When Le Pen arrived, Algeria was regarded not as a colony but as a District of France itself and home famed French author Albert Camus. But radicals had plunged Algeria into bloody, dirty terrorist warfare that, by the time France granted it independence on July 3, 1962, cost more than 250,000 French and Algerian lives.
Le Pen emerged from such combat as a fiercely passionate French nationalist with little love for foreigners, especially Arabs or Muslims. In France he became a zealous supporter of ultra-nationalist candidates, formed the National Front Party during the 1960s to advance such views, and adopted the motto of World War II’s Nazi-collaborating Vichy regime (which Le Pen has always refused to condemn): "Work, Family, Fatherland."
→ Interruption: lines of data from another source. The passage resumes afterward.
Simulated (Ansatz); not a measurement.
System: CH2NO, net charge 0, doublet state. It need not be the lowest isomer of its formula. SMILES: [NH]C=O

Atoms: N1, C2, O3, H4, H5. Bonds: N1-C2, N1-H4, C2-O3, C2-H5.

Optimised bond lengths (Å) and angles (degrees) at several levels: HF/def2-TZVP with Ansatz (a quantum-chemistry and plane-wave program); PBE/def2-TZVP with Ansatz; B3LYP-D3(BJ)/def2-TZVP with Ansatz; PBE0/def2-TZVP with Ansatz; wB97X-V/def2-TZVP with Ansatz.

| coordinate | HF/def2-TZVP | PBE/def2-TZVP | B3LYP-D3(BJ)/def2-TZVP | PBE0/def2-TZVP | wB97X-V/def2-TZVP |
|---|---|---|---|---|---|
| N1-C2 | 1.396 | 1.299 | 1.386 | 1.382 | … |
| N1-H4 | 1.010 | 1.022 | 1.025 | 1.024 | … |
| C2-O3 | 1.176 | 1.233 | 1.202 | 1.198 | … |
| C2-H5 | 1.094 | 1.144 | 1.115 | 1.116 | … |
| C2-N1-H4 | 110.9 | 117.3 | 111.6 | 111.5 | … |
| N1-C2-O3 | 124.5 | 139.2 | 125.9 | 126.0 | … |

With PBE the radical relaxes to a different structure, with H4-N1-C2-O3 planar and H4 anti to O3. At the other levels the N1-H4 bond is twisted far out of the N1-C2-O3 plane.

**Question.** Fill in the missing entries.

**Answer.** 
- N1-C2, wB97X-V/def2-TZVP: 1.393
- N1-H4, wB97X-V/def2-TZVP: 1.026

Le Pen, in more than half a dozen runs as a presidential candidate, mined a dark subterranean vein of racism and resentment, tapping the kinds of hatred that led Vichy to ship 75,000 French Jews off to Hitler’s death camps. (Remember how Bill Clinton’s supporters urged America to imitate France’s "superior" moral tolerance and indifference?)
"In a book of 1,000 pages on the Second World War," Le Pen once infamously said, "the gas chambers take up 10 to 15 inches. That is a detail."
But in 2002 Le Pen had refocused his softened message – "I am not a racist. I am a Francophile" – onto targets that found widespread popular resonance – crime, immigration, and the loss of French sovereignty and independence to a unified European government ruled from Brussels.
Fear of crime was soaring in France, especially since March 27 when a madman walked into the legislative chamber in the Paris suburb of Nanterre and opened fire, killing eight city council members. Violent crime by "ghetto youth" to many in France has become a code-word for race.
The recent firebombings of Jewish synagogues in Marseilles and Montpellier (as well as Antwerp and Brussels), apparently by Muslim immigrants, ironically fueled voter fear and desire to send a get-tough-on-crime message by voting for two-fisted Le Pen.
"Europe is becoming Islamicized," says Pat Buchanan. His book The Death of the West: How Dying Populations and Immigrant Invasions Imperil Our Country and Civilization (Thomas Dunne/St. Martin’s Press, 2002) argues that mostly Muslim immigrants from North Africa and Turkey are flooding into Europe as its own Caucasian population declines.
In Europe – because of birth control, abortion, euthanasia, loss of faith, selfishness, and government welfare supplanting the need to have children to provide for one’s old age – birth rates are far below replacement level and falling, warns Buchanan.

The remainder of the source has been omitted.